Margin of error in surveyors and valuers negligence claims
In the case of Blemain Finance Ltd v E.Surv Ltd  EWHC 3654 (TCC) the court considered the margin of error in surveyors and valuers negligence claims. The Claimant sought damages in negligence against the Defendant surveyors in relation to the valuation of a residential property. The Defendants surveyor had valued the property at £3.4m in July 2007. The owners got into financial difficulties and the property was repossessed and sold for £2m.The Claimant recovered nothing from the sale. The losses were agreed between the parties at £302,000.
In another claim , Webb Resolutions Ltd v E.Surv Ltd  EWHC 3653 (TCC), the same Judge had considered the correct approach to the law in relation to negligent valuations, and the parties had agreed in this case that Webb could be treated as the principal judgment in respect of this case as the same experts and legal teams had been involved.
The Defendant owed the Claimant a duty of care by way of an implied term in their contract to carry out the valuation to the standard expected of a reasonable valuer of ordinary competence and experience.

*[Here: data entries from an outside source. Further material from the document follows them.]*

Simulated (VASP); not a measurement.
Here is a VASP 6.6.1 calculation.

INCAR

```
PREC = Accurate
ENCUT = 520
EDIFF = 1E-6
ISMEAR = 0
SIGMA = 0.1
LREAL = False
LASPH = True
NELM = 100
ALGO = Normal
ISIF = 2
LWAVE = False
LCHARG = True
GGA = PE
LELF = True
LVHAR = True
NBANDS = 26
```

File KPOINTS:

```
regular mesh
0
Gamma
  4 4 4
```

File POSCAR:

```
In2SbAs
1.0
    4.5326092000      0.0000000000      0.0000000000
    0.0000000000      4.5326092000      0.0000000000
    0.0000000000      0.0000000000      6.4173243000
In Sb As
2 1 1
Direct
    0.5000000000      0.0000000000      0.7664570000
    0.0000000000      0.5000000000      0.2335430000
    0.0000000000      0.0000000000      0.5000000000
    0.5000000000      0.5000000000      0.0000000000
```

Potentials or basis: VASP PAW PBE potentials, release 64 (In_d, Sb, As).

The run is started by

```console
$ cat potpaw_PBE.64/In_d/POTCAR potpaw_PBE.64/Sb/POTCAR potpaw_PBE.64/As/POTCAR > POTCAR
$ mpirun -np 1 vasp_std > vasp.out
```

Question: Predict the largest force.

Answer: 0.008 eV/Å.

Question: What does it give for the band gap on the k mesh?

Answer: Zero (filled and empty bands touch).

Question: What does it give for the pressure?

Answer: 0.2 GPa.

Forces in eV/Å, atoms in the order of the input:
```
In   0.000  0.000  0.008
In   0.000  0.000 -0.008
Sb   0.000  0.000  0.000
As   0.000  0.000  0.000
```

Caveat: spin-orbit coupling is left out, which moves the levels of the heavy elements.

The Judge referred to his earlier decision of K/S Lincoln and Others v CB Richard Ellis Hotels Limited  EWHC 1156 (TCC) where he summarised the authorities as to the margin of error in Surveyors and valuers claims.
(a) For a standard residential property, the margin of error may be as low as + or – 5%;
(b) For a valuation of a one-off property, the margin of error will usually be + or – 10%;
(c) For a property with exceptional features, the margin of error could be + or – 15%, or even higher in an appropriate cases.
In deciding whether M’s valuation was negligent, the court had to apply a margin of error or bracket by reference to the evidence. How the surveyor arrived at the figure of £3.4m was entirely unexplained but he did make clear that the figure was provided by the prospective borrowers. The three comparable properties he identified offered a range of £1m, and the expert evidence was that that was simply too wide a range.
The surveyors observation that the comparable properties were in a worse location was not borne out by the evidence. The judge considered they might even have been in a better location. The Defendants performance of the valuation exercise was negligent. There was no justification of the valuation in the valuation document.
The court then went on to consider whether despite the negligence a valuation had been produced within a reasonable bracket or margin of error.
This was a second mortgage of a one-off property of unusual design and the court held that the margin on either side of the correct valuation was ten per cent. It was not a sufficiently one off property to justify a margin of £15% although in reality it made no difference to the claim whether it was 10% or 15%.
The correct valuation was £2.8m, with a 10 per cent range either way That would take the upper limit of the valuation to £3.08m.
All the Defendants evidence had been geared towards getting to a figure of £3.1m and then arguing for a large bracket into which the £3.4m would just about fall. That only strengthened the view that the Defendants valuation was negligent.
The valuation was one to which no reasonable valuer could have arrived at because the surveyor had failed to approach the valuation exercise in the right way. But for the negligent valuation, the Claimant would not have made the loan.
With regard to contributory negligence, the Defendant had to show that the losses had been caused by the Claimant. The appropriate standard to be applied to the Claimant was that of the reasonably competent second charge lender. The Defendant could not demonstrate that a reasonably competent lender would not have made the loan and the allegation of contributory negligence failed.